LangChain integration for Soniox
Project description
Soniox LangChain Integration
Get started using the Soniox audio transcription loader in LangChain.
Setup
Install the package:
pip install langchain-soniox
Credentials
Get your Soniox API key from the Soniox Console and set it as an environment variable:
export SONIOX_API_KEY=your_api_key
Usage
Basic transcription
Transcribe audio files using the SonioxDocumentLoader:
from langchain_soniox import SonioxDocumentLoader
# Using a URL
loader = SonioxDocumentLoader(
file_url="https://soniox.com/media/examples/coffee_shop.mp3"
)
docs = list(loader.lazy_load())
print(docs[0].page_content) # Transcribed text
You can also load audio from a local file or from bytes:
# Using a local file path
loader = SonioxDocumentLoader(file_path="/path/to/audio.mp3")
# Using binary data
with open("/path/to/audio.mp3", "rb") as f:
audio_bytes = f.read()
loader = SonioxDocumentLoader(file_data=audio_bytes)
Async transcription
For async operations, use alazy_load():
import asyncio
from langchain_soniox import SonioxDocumentLoader
async def transcribe_async():
loader = SonioxDocumentLoader(
file_url="https://soniox.com/media/examples/coffee_shop.mp3"
)
docs = [doc async for doc in loader.alazy_load()]

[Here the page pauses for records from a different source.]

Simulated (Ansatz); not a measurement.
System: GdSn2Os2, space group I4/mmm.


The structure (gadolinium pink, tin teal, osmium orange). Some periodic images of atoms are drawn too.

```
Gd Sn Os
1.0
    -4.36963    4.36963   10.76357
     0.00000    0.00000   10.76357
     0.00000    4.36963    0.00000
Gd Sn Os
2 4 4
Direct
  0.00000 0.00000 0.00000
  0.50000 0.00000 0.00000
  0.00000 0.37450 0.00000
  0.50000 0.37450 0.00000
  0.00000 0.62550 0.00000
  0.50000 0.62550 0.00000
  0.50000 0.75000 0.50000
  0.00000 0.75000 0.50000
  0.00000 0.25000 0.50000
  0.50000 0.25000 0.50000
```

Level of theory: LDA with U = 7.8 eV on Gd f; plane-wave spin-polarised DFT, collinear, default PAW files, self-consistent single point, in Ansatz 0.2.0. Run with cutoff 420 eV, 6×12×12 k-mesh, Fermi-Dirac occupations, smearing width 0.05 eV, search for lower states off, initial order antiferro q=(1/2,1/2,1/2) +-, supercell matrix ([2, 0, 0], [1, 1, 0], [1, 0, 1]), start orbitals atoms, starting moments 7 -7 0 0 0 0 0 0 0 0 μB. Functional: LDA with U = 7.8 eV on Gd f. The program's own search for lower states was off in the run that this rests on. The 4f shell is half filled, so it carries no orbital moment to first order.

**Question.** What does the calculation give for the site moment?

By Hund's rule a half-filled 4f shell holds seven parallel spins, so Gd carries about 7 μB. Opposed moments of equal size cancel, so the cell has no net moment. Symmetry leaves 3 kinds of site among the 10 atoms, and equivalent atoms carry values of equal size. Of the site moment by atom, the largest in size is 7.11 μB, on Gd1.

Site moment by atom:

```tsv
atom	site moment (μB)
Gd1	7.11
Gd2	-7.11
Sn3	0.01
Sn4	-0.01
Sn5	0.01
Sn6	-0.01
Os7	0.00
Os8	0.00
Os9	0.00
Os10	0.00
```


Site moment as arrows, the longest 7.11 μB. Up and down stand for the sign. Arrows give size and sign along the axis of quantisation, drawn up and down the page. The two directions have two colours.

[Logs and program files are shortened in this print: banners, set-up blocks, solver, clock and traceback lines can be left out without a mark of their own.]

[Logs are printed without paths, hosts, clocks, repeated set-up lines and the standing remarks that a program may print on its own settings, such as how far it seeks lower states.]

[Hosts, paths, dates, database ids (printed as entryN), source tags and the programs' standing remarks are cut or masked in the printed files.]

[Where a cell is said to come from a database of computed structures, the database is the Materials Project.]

print(docs[0].page_content)
asyncio.run(transcribe_async())
Advanced usage
Language hints
Soniox automatically detects and transcribes speech in 60+ languages. When you know which languages are likely to appear in your audio, provide language_hints to improve accuracy by biasing recognition toward those languages.
Language hints do not restrict recognition — they only bias the model toward the specified languages, while still allowing other languages to be detected if present.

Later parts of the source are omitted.